RALEIGH, N.C. – Barbara Smalley-McMahan is a community activist in Raleigh.

“I’m doing a lot of stuff behind the scenes,” Smalley-McMahan said. “Not necessarily all the time out in the protesting. But the work I’ve been doing is what we all need to be doing.”

While she's been involved in the recent Black Lives Matter protests, voting rights is what initially sparked her fire to get involved. Smalley-McMahan is an ordained American Baptist minister, but in 2013 she spoke out to state legislators against the voter ID law.

“I wound up quitting my job,” Smalley-McMahan said. “I got very involved in the Moral Monday movement. I got arrested with that movement three times.”

She's encouraged by the mix of people currently getting involved in the Black Lives Matter movement, but she hopes it continues even after the protests stop. And she hopes that white people take action.

“We cannot be deaf, dumb, and blind any longer,” Smalley-McMahan said. “Our neighbors are hurting and we’re benefiting from it. Even if it’s not made obvious. Because if it was obvious, most of us are good-hearted people and would never put up with it. But this was all built into the laws that sustain systemic racism.”

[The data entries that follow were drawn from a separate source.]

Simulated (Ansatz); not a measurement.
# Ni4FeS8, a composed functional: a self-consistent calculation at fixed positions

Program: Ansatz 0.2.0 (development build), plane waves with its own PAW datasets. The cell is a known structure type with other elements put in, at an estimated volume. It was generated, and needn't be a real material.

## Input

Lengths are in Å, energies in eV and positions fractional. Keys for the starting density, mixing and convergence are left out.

Her friend and fellow activist, Wanda Gilbert-Coker is involved in several groups, including Raleigh PACT, which stands for police accountability community task force.

She says it's important for people to understand that the advocates are on the ground and need your help.

“To understand that Black Lives Matter and these other organizations started out with moms, just ordinary people who wanted to change and have effective change,” Gilbert-Coker said. “And that’s exactly who we are in Raleigh. We’re just ordinary people, but we’re impacted and we want to see change.”

To help promote change, look at the issues that matter to you.

“Pick what you care about,” Smalley-McMahan said. “It’s all related, housing, education, policing, healthcare, it’s all related. And there are grassroots groups out there in the black community, in all minority groups working to get structural racism dismantled.